Two Sides to Every Coin

By: Ferguson-Johnson Wealth Management | April 1, 2022

Frankly, it has been an unpleasant start to 2022 in financial markets. Concerns over inflation, a hike in  interest rates and, of all things, a land war in Europe has weighed on both stock and bond markets alike  to start the year.

Fortunately, March saw some rebounding from the lows that were hit at the end of  February. Whether this recovery will be sustained through the second quarter is unknown. 

Once again, I want to levy a usual reminder that being fearful during downturns can lead to ruin. Believing that somehow this time will be different than every downturn that has come before is likely a  path to an undesirable portfolio outcome.  

One silver lining is that value stocks are just below breakeven while growth is down double-digits – a sharp reversal of the trend that has prevailed over the past few years.

YTD Inflation Returns Graph

Source: FactSet, data as of 3/31/2022 

Inflation… Again… Still… 

I know I beat this drum a lot, but it constantly bears reminding. Please try to avoid letting news outlets  guide your attitudes on finances, markets, and the economy.

Is there a legitimate reason to have  concerns about things like inflation and interest rates? Absolutely. Should the magnitude of that concern be at a level that an hour of watching nighttime news would suggest? Not even close. 

It doesn’t matter on which side of the political aisle you fall. All flavors of news programs are, by design,  constructed to tap into your fears and leave you feeling uneasy. Humans are equipped with a behavioral response to danger.

We want to be informed of the things that threaten us so that we can take the actions required for self-preservation. As a result, we tune back in, day in and day out, to find out what  there is to be afraid of.

If there isn’t anything to worry about, we’d stop watching. It’s not in the interest  of any news network to give a signal of calm or safety, irrespective of veracity. They would lose viewers,  which would lead to losing ad revenue. Instead, we’re fed another reason why inflation signals the end  of days and who we should be mad at about it.  

The reality is that inflation is still high. FRED data suggests that CPI is now rising at about 8% year-over year. 

High Inflation Rising Consumer Price index

Source: US Bureau of Labor Statistics

Though, I’m sure that number isn’t a surprise. Anecdotally, non-finance people in my life have a more  accurate quote on inflation at any given moment than I do because the news tells them what it is every  day. 

What the news often fails to point out is the other side of the economic coin. All of the vitals for the American economy are remarkably strong.

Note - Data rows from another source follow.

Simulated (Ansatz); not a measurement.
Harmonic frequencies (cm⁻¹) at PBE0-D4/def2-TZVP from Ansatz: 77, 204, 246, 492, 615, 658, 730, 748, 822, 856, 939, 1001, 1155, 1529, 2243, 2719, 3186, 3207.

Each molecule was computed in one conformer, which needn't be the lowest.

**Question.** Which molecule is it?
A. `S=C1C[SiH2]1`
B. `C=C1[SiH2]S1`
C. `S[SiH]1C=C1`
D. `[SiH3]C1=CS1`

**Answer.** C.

Unemployment is near historic lows at 3.8%1. Employers continue to increase wages. High (> $30/hr) and middle ($20-30/hr) income earners are seeing wage increases roughly in line with current inflation rates and low (< $20/hr) earners have seen increases of  nearly 15%, on average2.

Retails sales (which can serve as a barometer for household economic health)  increased 15.9% over the last year3. Revised 2021 GDP reported at 6.9%4. Household net worth rose  14.4%5.  

Despite inflation, everything suggests that the average American household is arguably in better shape  than it was a year ago. 

Other Tax & Economic Updates 

After the unexpected collapse of the Build Back Better bill in congress in December, legislators have  made some movement on new legislation that affects the treatment of a few retirement provisions  which may be applicable to our clients. Most notably, increasing the onset age of Required Minimum Distributions from age 72 to 75 along with enhancements to 401(k) contribution limits and rules. 

The bill has already cleared the house with strong bi-partisan support. We’ll see if it continues its  momentum in the Senate or if significant carve outs stymie things once again. We will obviously stay  abreast of the developments and interpret how any legislative changes may impact our financial planning recommendations. 

As always, we look forward to our next conversation with you. 

1 Source: US Bureau of Labor Statistics, data as of February 28, 2022. 

2 Source: US Bureau of Labor Statistics, data as of February 28, 2022. 

3 Source: US Census Bureau, data as of February 28, 2022. 

4 Source: US Bureau of Economic Analysis, data as of December 31, 2021. 

5 Source: US Board of Governors of the Federal Reserve System, data as of December 31, 2021.

Past performance is no guarantee of future results.

This newsletter contains general information that may not be suitable for everyone. The information contained herein should not be construed as personalized investment advice. Past performance is no guarantee of future results. There is no guarantee that the views and opinions expressed in this newsletter will come to pass. Investing in the stock market involves gains and losses and may not be suitable for all investors. Information presented herein is subject to change without notice and should not be considered as a solicitation to buy or sell any security. Investment advisory services offered through Ferguson-Johnson Wealth Management, a registered investment adviser.